I know of no reason that suggests it is impossible to combine methods as you indicate.
There may be other viable approaches, and the question is whether it is worthwhile to pursue
this (or other) approaches.
Here's another approach (not original with me). You can write out the proofs of all mathematical
theorems by setting a huge number of monkeys up with keyboards, and having them type randomly.
They will, as is well known, produce all of Shakespeare's plays. But all the theorems, too. And their proofs.
Now today, we could simulate the monkeys with GPUs, making this way way easier.
Now if you are using NNs to choose tactics, I would guess that would be more viable than the
monkeys. But would you (say) invest money in a company pursuing this?
In my experience, humans have puzzled over various tactics in computer algebra system design,
such as ... of the 5 or so polynomial greatest common divisor algorithms implemented in
Maxima, which should we use for particular polynomials p, q? Do you think a NN could be
trained for this decision? As I recall, the decision for optimally computing g=GCD(p,q)
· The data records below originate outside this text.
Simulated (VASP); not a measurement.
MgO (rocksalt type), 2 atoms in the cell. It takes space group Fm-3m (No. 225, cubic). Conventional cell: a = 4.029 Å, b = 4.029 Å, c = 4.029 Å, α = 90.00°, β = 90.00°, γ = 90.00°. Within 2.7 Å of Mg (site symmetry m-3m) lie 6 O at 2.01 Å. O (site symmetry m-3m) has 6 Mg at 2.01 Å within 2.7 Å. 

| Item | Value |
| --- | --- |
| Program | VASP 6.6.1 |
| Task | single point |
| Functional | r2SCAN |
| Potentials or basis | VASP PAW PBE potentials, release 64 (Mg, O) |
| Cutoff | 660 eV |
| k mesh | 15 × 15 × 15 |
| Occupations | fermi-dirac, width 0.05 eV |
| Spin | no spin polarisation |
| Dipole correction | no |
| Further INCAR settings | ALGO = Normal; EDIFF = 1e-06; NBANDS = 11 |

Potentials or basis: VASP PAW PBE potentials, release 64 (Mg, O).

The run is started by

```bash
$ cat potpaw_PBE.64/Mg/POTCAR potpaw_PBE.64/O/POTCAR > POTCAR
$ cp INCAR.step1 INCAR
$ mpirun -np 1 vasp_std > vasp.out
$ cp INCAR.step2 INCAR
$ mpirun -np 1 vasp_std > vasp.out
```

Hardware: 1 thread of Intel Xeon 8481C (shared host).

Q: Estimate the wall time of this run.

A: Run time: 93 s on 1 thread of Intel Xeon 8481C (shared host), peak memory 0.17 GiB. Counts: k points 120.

is easy if you know all of g,p,q. If you don't have g, there are a few obvious cheap
heuristics that are easy for a human to figure out, but they are not of general use.
Now I can't prove it is impossible to come up with a NN solution --- in fact if you have
many monkeys, you can generate all polynomials of length 1: a,b,c,d,....z,0,1,2,3,4....9
All polynomials of length 2 [just 2 digit numbers .. 10,11,....,99], All polynomials of length 3
[2*a, a+1, a+2, ....a+9, a+b, ... z+9,...] . You might have clever monkeys that do this in strictly alphabetical
order. You can then compute all the GCD of all pairs of polynomials with fewer than X characters each
using each of the candidate GCD algorithms, and remember which one was fastest. Then when
you need to compute a GCD, you can expect that the NN will tell you which algorithm is fastest.
Of course, the NN might also just tell you the answer GCD.
This exhaustive search through all pairs of syntactically valid polynomials ... uh, maybe not
the right task??
So how did humans choose the right algorithm? They surmise from various perspectives which
algorithm is likely to be fastest, do some random tests, and maybe allow the user to choose
another algorithm based on special application-specific knowledge. For instance, if you
know in advance that g=GCD(p,q) is very likely to be 1, you use one algorithm. If you
expect that g is of degree almost as large as the degree of p or q, you use another.
Now if there are a set of places in a CAS where a NN can make a big difference in
tactical decisions based on the mathematical inputs to an algorithm, I would be interested in learning of them. The neurosymbolic effort seems aimed at designing
a framework -- a meta system to support the joining of distinct modes. Eh, no argument in principle. Is it better to just do Alpha 0 or to have an assistant that
says "don't bother- we know this branch is infeasible for algorithmic reasons". I vote for the one with the assistant.
But of the target applications, none of them look towards making the
tactical decisions in a computer algebra system. Or even where those are. Typically, if you are really really at a loss as to whether to do Plan A or Plan B
and you know one of them is going to be 100x faster, you do them both,
sharing resources. The first one to finish shuts down the other process.
How bad could this be? Running 2 processes, even interleaved on one CPU...
it should take about 2X the fastest one.
For the actual neurosymbolic application areas I suspect there may be many more than 2 plans, or some other important difficulties. And then combining strategies may be a winner.
But we are talking about computer math here, and what decisions do you think
a NN can make, based on analysis of input?
On Thursday, February 3, 2022 at 3:13:40 AM UTC-8, Momchil Peychev wrote:
Another viable approach is combining neural (AI) models and symbolic methods, e.g. http://www.neurosymbolic.org/
You don't need the NN to add numbers or integrate polynomials. But a NN can be useful to tell you "OK, try this tactic now, it may be useful here". Where the tactic is executed by some formal method (e.g., Lean or Rubi rule, etc.).
Moreover, there has also been some progress on the competitive programming side, not only competitive mathematics: https://alphacode.deepmind.com/
Is there any strong argument *against* trying to combine the best of both worlds?